Saturday, September 15, 2007

Alexis Debat and Amer Taheri: Connecting the dots.


Quickly now ... refresh your memory regarding infantile whiner and hacktacular little pissant Brian Lemon's gloating over a total non-story regarding disgraced ex-ABC consultant Alexis Debat. Take your time. I'll wait...

Ah, you're back. Now get a load of this:

The neocon link to the ABC News scandal

As predicted yesterday, the scandal over disgraced ex-ABC News consultant Alexis Debat continues to spin out of control, with major implications for the way that Americans have been getting their news about the flashpoints that could determine war or peace in the Persian Gulf and South Asia...

... blah blah blah ... Hello? What's this?

In the meantime, little attention had been paid to the French journal Politique Internationale -- which published Debat's bogus "interviews" with Barack Obama, as well as Hillary Clinton, House Speaker Nancy Pelosi, New York City Mayor Michael Bloomberg, former Federal Reserve Chairman Alan Greenspan, former Microsoft chairman Bill Gates, and former UN Secretary General Kofi Annan.

But the French magazine deserves closer scrutiny. In continuing to connect the dots between Debat and the push for a neoconservative agenda that includes ratcheting up war tensions with Iran, it turns out that a prominent member of the neocon movement has served as editor of Politique Internationale for much of this decade.

Iranian-borm Amir Taheri (pictured at top) -- who edited a leading Iranian newspaper prior to the 1979 overthrow of the Shah and has since written for a number of western publications, including several owned by conservative press lord Rupert Murdoch -- has been a leading voice in Politique Internationale. It's not clear what his current role is, but in numerous press reports from 2001 through 2006 he was listed as its editor.

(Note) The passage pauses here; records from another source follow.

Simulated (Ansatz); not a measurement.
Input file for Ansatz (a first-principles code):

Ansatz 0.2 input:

Taheri ... Taheri ... ah, yes ... that Amir Taheri:

And like Debat, Taheri's work has been called into question in recent years. Most notably, Taheri reported in a column in Canada's National Post in May 2006 that Iran had passed a law requiring the country's Jews and other religious minorities to wear coloured badges identifying them as non-Muslims. The story was received wide play in conservative circles, but it was not true -- the newspaper had to publish a retraction the next day.

Just make yourself comfortable and read the whole thing. Hey, Brian ... there's something for you to write about, no? And I'll be expecting that "hat tip."

(Double wag of the tail to e-mailer Tim H.)

LEMON-FLAVOURED SMACKDOWN AFTERSNARK
: What I find most amusing about this story is how actual investigative journalists have taken the first clues, and run with them, and have proceeded to untangle a growing scandal regarding the unreliability of neo-con-produced "news", and how that fake news was/is being used to drive American foreign policy.

Brian and MaryT, on the other hand, take the same story and conclude, "The mainstream media gets it wrong sometimes! Ha ha!" Those two would have to aspire to be shallow and superficial.